On 20.04.2016, the Bakırköy Public Prosecutor filed a bill of indictment against Ayşe Çelik and Kadir Tunali, an executive director at Kanal D who was responsible for the show. Ayşe Çelik was charged with disseminating propaganda in support of PKK under Article 7 (2) of the Law on Prevention of Terrorism (the Law No 3713), and Article 53 of the Turkish Penal Code on account of her speech on the live broadcast of Kanal D. The public prosecutor submitted that the following passages in the speech constituted propaganda in favour of an illegal organisation:

“Are you aware of what is going on in the Southeast Turkey? Unborn children, mothers, people are being killed here. You should say stop. The things happening here are reflected so differently on TV screens or on the media. Do not remain silent. As a human being, have a sensitive approach. See, hear and lend us a hand. It is a pity, do not let those people, those children die; do not let the mothers cry anymore. People are struggling with starvation and thirst, babies and children too. Don’t remain silent. “

At the material time, Article 7(2) of the Law on Prevention of Terrorism read as follows:

“Any person who disseminates propaganda in support of a terrorist organisation shall be liable to a term of imprisonment of between one and five years.”

The Bakırköy Public Prosecutor decided not to prosecute against television show host Beyazıt Öztürk on the ground that ‘Beyazıt Öztürk did not know that the guest on the phone would go beyond the agreed extent of the conversation, later lost control of the course of events in the programme and there was therefore no solid evidence pointing to any deliberate action by Özturk.’

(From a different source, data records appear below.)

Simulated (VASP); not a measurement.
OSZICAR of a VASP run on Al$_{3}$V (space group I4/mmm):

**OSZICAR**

In support of the indictment, the public prosecutor submitted video records of the television show, report by experts examining the video records, the statement of the defendant to the police, decision 2016/103 of the Supreme Council of Radio and Television (RTUK) which took action against the host of the programme Beyazıt Öztürk, and Kanal D for violating TV broadcasting regulations.

On 23.08.2016, the first hearing was held at Bakırköy 2nd Assize Court where Ayşe Çelik made her defence submission. She was represented by Mr Mahsuni Kahraman, a lawyer practising in Diyarbakir. She stated that she stood behind her words and argued that, this case infringed her right to liberty and security and her right to freedom of expression .The defendant submitted that the accusation pursuant to Article 7(2) of Law No. 3713 had been in breach of Article 10 of the European Convention on Human Rights (ECHR) because her speech had not contained any elements that could be considered an incitement to violence. During the hearing the defendant denied having committed any criminal offence. The defendant contended that she had not intended to disseminate propaganda. She also thanked all scientists, politicians, intellectuals, artists and lawyer friends, who believed her innocence and embraced her words.

Ayşe Çelik received a wide support from the human rights community including scientists, politicians, intellectuals, artists, and lawyers. 38 individuals, for instance, signed a copy of Ayşe Çelik’s statement, denouncing themselves to the Bakırköy Public Prosecutor as ‘accomplices of Ayşe Çelik in this crime, if her words indeed constitute a crime.’ The public prosecutor accused them for the same act.  They stated in their joint defence at the court that, “Neither Ayşe Çelik, nor us are on trial in this case; a peace demand and the truth is on trial. Humanity and conscientious sensitivity can not be punished. We have protected the cry of Ayşe Çelik, we have joined the voice of the truth. This voice can not be a crime.” The defendants, who were represented by a number of lawyers, also submitted their written statements to the court setting out the principles of protection of the right to freedom of opinion and expression.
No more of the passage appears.